She slipped around the table and started to walk past him, but he reached out and grasped her wrist. “Jeena. Don’t be that way. I’ll drive you home. I’m sorry.”
Shaking off his hand, she stepped out of his reach and lowered her voice, conscious of the curious looks from the tables nearby. “I’ll get a taxi. Have a great life, Sean.”
Somehow she managed to exit the restaurant without calling more attention to herself. Humiliation at making a scene while leaving the table forced her to increase her pace and not look back. The poor waiter—she’d nearly bowled him over while rushing from the table. But no way could she allow Sean to see her cry. She needed to get home and face this. The tears would come later, and no telling when they’d stop.
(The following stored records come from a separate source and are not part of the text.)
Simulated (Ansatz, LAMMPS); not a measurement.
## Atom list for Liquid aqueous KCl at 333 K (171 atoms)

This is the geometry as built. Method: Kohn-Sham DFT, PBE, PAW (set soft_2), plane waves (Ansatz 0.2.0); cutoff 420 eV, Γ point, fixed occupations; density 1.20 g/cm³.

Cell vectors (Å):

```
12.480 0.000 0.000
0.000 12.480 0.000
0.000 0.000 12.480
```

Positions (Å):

Men. Anger bubbled inside, momentarily pushing aside the sting of tears. Her father had proven men couldn’t be trusted—he hadn’t loved her, either. Why had she forgotten? Never again would a man suck her in with promises and lies. From now on, her career would come first. She’d show them all. The only person in the world who mattered was her grandmother. She’d neglected her recently, but tomorrow was a new day. Grammie would be happy to see her, and Sean was no longer important.
Whew! This novel packs a whole lot of emotional baggage and upheaval. I kept having to put it down to sort out the emotional impact — but for the very same reason I kept picking it back up. Jeena goes from rags to riches in very short time, but in the process she learns what its like to have real friends and that there are things much more precious than anything money can buy. And through it all Jeena tries to decide who she should believe in, the God her Grammie taught her about, the God her father taught her about, or no God at all.